Persian relations were good for the first years of Theodosius' reign. Isdigerdes' sponsorship of the emperor at his accession and his apparently moderate attitudes towards Christianity assured amicability between the two empires until the Great King's death in 421.[[18]] But with his death and the accession of his son, Vararanes V, hostilities broke out again. The new king allegedly began a persecution of Christians, and some Roman citizens were harassed. The king embarked upon a campaign against Rome's eastern territories, but was very quickly defeated by several able generals, including one Germanic officer, Ardabur. Having been defeated on all fronts, the Persians and Rome signed the One-Hundred-Year Peace, which was supposed to recognize each nation's borders and keep them largely demilitarized.[[19]] Despite several infractions of that peace, including one in 440-441 with the accession of Isdigerdes II, the treaty remained largely unviolated for the rest of the fifth century. Not until 502 did a major confrontation between Rome and Persia erupt into war.

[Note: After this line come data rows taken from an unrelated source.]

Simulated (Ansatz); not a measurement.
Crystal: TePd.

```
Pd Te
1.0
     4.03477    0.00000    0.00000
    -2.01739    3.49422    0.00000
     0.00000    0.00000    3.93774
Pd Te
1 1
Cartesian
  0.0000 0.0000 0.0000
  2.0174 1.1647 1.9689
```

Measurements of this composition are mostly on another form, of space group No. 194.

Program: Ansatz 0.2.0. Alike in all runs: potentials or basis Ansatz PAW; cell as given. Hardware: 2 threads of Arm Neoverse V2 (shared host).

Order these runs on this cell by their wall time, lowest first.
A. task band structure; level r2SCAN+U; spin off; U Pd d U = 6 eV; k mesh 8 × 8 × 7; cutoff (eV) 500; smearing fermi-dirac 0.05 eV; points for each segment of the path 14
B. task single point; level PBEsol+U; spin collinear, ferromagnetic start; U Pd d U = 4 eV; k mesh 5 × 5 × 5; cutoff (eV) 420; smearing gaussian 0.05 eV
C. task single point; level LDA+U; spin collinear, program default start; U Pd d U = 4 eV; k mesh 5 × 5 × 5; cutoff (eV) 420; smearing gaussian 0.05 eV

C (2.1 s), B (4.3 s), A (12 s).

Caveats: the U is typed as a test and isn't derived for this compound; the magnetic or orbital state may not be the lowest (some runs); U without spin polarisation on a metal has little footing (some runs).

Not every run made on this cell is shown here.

Of much greater concern were the steppe-dwellers of central Asia, the Huns. As nomadic horsemen, they rarely recognized central authority and thus had not represented a concerted threat to Rome's security. But under Rua, who successfully united the smaller tribes under his rule, they were able to directly affect the overall state of the Empire. Early in Theodosius' reign, a large contingency of Huns under Uldin had attacked Thrace. Although defeated, this first major sojourn into imperial territory presaged things to come. Despite repeated attempts to fortify the Balkan hinterlands against incursions of foreign invaders, the court at Constantinople found it politically expedient to deal with Hun aggression more directly; thus sometime in the mid-420s, the first annual indemnity, amounting to 350 pounds of gold, was paid to Rua.

Shortly thereafter, Rua died and was replaced by his even more able nephew, Attila (and Attila's brother, Bleda), who immediately demanded the doubling of the annual tribute to 700 pounds of gold and forced Theodosius' government to sign a treaty that was highly advantageous to the Huns. In 441, while Theodosius was engaged in campaigns against the Persians and the Vandals in the west, Attila made new demands on the government. When they were refused, the king plundered and sacked cities along the Danube. The Roman army was defeated and in 443, an even more humiliating treaty and tribute was forced upon the court. Now the annual tribute stood at 2,100 pounds of gold, with an additional punitive payment of 6,000 pounds due immediately. In 448, the demands were again raised and met by the Empire. By the time of Theodosius' death, the eastern empire's resources were near exhaustion.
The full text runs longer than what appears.